Alkoomi Black Label Shiraz Viognier 2016
Standout value for money here, from a winery that continues delivering well-priced drinks. This red comes from all estate (Frankland River) fruit, and matured for 12 months in 20% new oak. It is a Shirognier (my Shirognier) where the Viognier actually works, giving a lift to a mid-weight wine that would have been quieter otherwise. Boysenberry, regional mint, plums and then a little black pepper. The joy here is the simple purity – the tannins are fine, the balance just great. It’s a little warm to finish but that’s my only quibble otherwise a good plump style cool climate Shiraz. Best drinking: Good now, better next year and will go for 8 years. 17.7/20, 92/100. 14.5%, $24. Would I buy it? A few glasses for sure.
d’Arenberg The Laughing Magpie Shiraz Viognier 2013
Inky red and still a purple fruit edge, much like the GSM. Again, great colour for it’s age. You wouldn’t immediately expect this to have much Viognier, as it is a deep red that is very much Shiraz first. Typical d’Arenberg mouth coating tannins, a thick and rippling red that still looks very youthful. It’s a fudgey and quite savoury wine, definitely softened thanks to the Viognier. Good, hearty Vale red if a little warm, with real intensity. Best drinking: Good now, and will be a 15 year wine for sure. 17.7/20, 92/100. 14.6%, $29. Would I buy it? A glass or so.

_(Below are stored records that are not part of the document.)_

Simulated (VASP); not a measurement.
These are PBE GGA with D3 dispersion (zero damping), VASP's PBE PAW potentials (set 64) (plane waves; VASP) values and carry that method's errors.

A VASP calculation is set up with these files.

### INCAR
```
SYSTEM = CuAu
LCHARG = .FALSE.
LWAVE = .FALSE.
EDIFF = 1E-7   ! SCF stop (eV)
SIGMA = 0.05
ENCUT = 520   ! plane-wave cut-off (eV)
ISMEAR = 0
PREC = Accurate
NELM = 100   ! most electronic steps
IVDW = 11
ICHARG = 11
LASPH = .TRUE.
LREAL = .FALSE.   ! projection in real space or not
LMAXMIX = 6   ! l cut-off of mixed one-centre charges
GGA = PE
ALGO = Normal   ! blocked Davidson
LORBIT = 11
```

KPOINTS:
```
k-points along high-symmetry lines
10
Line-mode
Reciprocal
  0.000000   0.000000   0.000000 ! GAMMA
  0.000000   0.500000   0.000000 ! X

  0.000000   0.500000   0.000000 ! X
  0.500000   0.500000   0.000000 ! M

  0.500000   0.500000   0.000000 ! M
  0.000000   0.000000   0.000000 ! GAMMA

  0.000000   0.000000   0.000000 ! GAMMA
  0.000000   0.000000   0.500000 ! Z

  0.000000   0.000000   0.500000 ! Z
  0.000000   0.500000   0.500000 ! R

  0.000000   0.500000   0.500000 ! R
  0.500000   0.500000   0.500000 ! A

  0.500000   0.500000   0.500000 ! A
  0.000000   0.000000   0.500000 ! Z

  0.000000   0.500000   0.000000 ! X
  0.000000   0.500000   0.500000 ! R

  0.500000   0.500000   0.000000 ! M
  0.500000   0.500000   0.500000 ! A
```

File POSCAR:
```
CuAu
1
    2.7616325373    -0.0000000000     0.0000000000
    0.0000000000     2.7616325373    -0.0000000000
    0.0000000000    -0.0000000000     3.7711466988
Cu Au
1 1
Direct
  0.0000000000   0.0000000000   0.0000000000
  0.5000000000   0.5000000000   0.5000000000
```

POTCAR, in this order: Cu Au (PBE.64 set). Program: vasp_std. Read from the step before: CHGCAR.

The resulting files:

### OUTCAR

Sherrah Grenache Shiraz Nero d’Avola 2017
There’s no shortage of liveliness in these Sherrah releases and this is a bright and energetic McLaren Vale red. Grenache is the star here, in what is a light and easy drink of cranberry and currrant fruit that gets more bitter as you go along. Real energy and lift, that initially seems a bit simple but builds some life as it goes along. Good drink, with deceptively more layers than you’d first think. Best drinking: Over the next 7 years. 17.7/20, 92/100. 14%, $30. Would I buy it? I’d share a bottle.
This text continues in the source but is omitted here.